KABUL — Shamsuddin, his wife and their three children sit cross-legged on the floor around the cloth that Afghans traditionally eat off and use bread to pick from a single dish of cooked wax beans and onion.
Up to 18 million people in Afghanistan live on less than US$2 a day and are considered food-insecure, FAO says
With a sliced cucumber for salad, this lunch cost nearly a full days' earnings, says the weary-looking man who makes about 100 afghani (two dollars) a day delivering vegetables in a wheelbarrow.
"For our next meal, I have no money. What can I do but to sleep hungry?" asks the swarthy 38-year-old, who has lived in a tent in a refugee camp on the outskirts of Kabul since returning from Pakistan five years ago.
Shamsuddin, who goes by one name, is among millions struggling to survive in war-ravaged Afghanistan, one of the world's poorest countries where unemployment is 40 percent and half the population is under the poverty line.
It is the poorest who are worst hurt by a global rise food prices which have nearly doubled in three years, according to the World Bank.
Inflation in Afghanistan reached 22 percent in February, including 30 percent for food. It was about five percent in February 2007.
Shamsuddin says that six months ago his family's simple lunch would have cost half today's prices. "Everything is expensive -- vegetables, cooking oil, bread," he says.
The price of wheat, which makes the flat naan bread that is part of every Afghan meal, has risen 50-100 percent in recent months depending on the area of the country, the World Food Programme says.
"For millions of Afghans, the poorer segments of society who spend up to 70 percent of their meagre income on food, these food price rises put the basic necessities simply out of their reach," WFP Asia director Anthony Banbury said last week.
Fatema, who lives with her five children in the same refugee camp, says her family often has to go hungry.
"The prices have gone up and we can't always afford our three meals a day," she says. The family moved into the camp six months ago when a flood washed away their village in northern Badakhshan province.
Wealthier households have also had to make cutbacks.
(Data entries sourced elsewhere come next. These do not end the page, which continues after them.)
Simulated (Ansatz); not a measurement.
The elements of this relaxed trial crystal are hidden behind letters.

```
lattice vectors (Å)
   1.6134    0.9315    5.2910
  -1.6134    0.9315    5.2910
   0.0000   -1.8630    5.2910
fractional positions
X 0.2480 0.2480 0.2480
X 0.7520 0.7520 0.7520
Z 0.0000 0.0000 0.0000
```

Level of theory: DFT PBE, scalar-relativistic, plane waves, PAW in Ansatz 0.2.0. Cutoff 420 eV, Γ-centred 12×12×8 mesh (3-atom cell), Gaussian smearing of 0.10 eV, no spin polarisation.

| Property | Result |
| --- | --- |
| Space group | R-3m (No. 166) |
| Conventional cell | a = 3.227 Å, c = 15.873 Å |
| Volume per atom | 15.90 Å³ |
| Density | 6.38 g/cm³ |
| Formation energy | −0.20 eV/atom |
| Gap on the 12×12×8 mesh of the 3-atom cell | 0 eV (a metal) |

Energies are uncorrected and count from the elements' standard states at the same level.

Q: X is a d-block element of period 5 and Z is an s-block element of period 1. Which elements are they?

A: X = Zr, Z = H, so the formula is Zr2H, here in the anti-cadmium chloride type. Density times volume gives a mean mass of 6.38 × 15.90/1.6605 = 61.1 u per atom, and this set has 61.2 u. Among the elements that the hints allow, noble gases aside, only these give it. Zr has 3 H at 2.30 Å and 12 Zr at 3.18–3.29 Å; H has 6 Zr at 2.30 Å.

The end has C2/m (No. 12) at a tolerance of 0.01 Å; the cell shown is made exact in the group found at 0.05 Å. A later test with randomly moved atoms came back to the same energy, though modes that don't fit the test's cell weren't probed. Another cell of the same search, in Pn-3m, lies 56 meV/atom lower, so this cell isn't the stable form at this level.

"We used to eat fruit every day; now we can afford it only twice or three times a week," says Mohammad Akram, who earns between 500 and 800 dollars a month selling mobile phones. He has also halved the family clothing budget.
Mohammad Khalid, who works two jobs for about 200 dollars a month, says he has had to change the family staple to rice, rather than bread.
"I couldn't afford flour, so I had to switch to rice," he says, explaining that a 50-kilogrammes (110 pounds) sack of low-grade rice feeds his family for a month whereas the same amount of flour would last 15 days and is only a few dollars cheaper.
Afghanistan's own drought-plagued agriculture sector -- neglected in an internationally aided development drive in place since the extremist Taliban regime was removed in 2001 -- is unable to meet the country's wheat needs.
Even in a good year, the nation's cereal deficit can be more than 500,000 tonnes, according to the WFP. In 2006, drought took this to 1.2 million tonnes.
Ahmad Shafaee, an official in the ministry of agriculture, says low snowfalls and rains were likely to see a 30-percent drop in domestic grain production this year from last.
Neighbouring Pakistan is Afghanistan's main source of food but it banned commercial exports of wheat flour to this country in January.
WFP, which has said the ban means it cannot get the food it needs for Afghanistan where it will support six million people this year, is in talks with Islamabad about "humanitarian exemptions," Banbury said during a recent trip here.
The Afghan government has meanwhile set aside 50 million dollars to buy wheat with Commerce Minister Mohammad Amin Farhang travelling to Kazakhstan this week to finalise a deal, said ministry spokesman Jawad Omar.
The food would be distributed at subsidised cost to civil servants and the poor, he said.
A humanitarian tragedy can be avoided, Banbury said, but "we all need to do our part.
"It will not be easy, it will cost money and it will take a lot of work," he said.